For their new department store Dover street Market Ginza in Tokyo, the brand Comme des Garçons asked us to imagine a new version of a wooden cave. Rey Kawabuko’s vision puts forward a sharp contrast between a very neutral architecture: white walls, concrete and embedded lighting with a wild and invasive sculpture, which transforms the space. Her choice of organizing the room around two separate pillars makes this complementary project unique, where two giant trees crash on the ceiling.
Fantastique Canopee accidentally and randomly scatters across the space to break the stands’ limits. The watery energy of this wooden sea, composed of thousands of wooden planks fit together to form a harmonious and imperfect scaly skin, whose jagged curves spread and grow on the ceiling in an uncertain explosion.
The 9715 planks, laid one by one from the two vertical pillars’ basis were fixed one by one randomly. Without knowing where it would go and eventually end, the sculpture forms a structure which becomes wider to spread horizontally and overhang space in every direction. United, the two entities are striving to meet, through the glass panels of the escalator in the middle of the building, to form a one and only body.

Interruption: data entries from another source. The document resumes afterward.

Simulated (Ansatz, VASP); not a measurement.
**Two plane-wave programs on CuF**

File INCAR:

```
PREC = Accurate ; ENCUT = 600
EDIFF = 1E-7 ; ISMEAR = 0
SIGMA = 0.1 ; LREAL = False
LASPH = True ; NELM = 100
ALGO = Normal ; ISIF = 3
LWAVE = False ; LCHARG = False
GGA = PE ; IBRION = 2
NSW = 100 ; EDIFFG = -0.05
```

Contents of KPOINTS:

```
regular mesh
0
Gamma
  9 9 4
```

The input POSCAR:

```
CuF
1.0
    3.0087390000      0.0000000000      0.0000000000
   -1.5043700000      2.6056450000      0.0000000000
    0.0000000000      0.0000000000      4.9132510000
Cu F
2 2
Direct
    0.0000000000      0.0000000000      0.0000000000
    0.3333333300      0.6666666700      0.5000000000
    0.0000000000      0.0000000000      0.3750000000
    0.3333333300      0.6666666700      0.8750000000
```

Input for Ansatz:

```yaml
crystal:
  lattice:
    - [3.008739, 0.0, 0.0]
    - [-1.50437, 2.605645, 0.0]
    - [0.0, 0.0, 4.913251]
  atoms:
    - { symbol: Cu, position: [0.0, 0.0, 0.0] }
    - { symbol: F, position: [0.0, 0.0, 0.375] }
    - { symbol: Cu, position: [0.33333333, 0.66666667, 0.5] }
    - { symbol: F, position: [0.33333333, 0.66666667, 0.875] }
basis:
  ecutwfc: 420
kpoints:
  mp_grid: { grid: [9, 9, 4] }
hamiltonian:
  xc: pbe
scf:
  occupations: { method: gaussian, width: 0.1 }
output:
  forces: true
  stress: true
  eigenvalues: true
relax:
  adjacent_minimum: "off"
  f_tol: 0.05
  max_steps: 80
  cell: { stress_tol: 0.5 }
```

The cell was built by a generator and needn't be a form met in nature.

Smooth circulation are formed around the two spaces, the wooden masses break the corners’ limits whose implantation is unknown. The pieces of wood create irregular curves which are modified depending on the point of view, looking thin here and massive there. As they were built randomly on the spot, Fantastique Canopee’s vague and free curves make the sculpture look like an object verging on chaos and plant world in accordance with the brand Comme des Garçons’ spirit.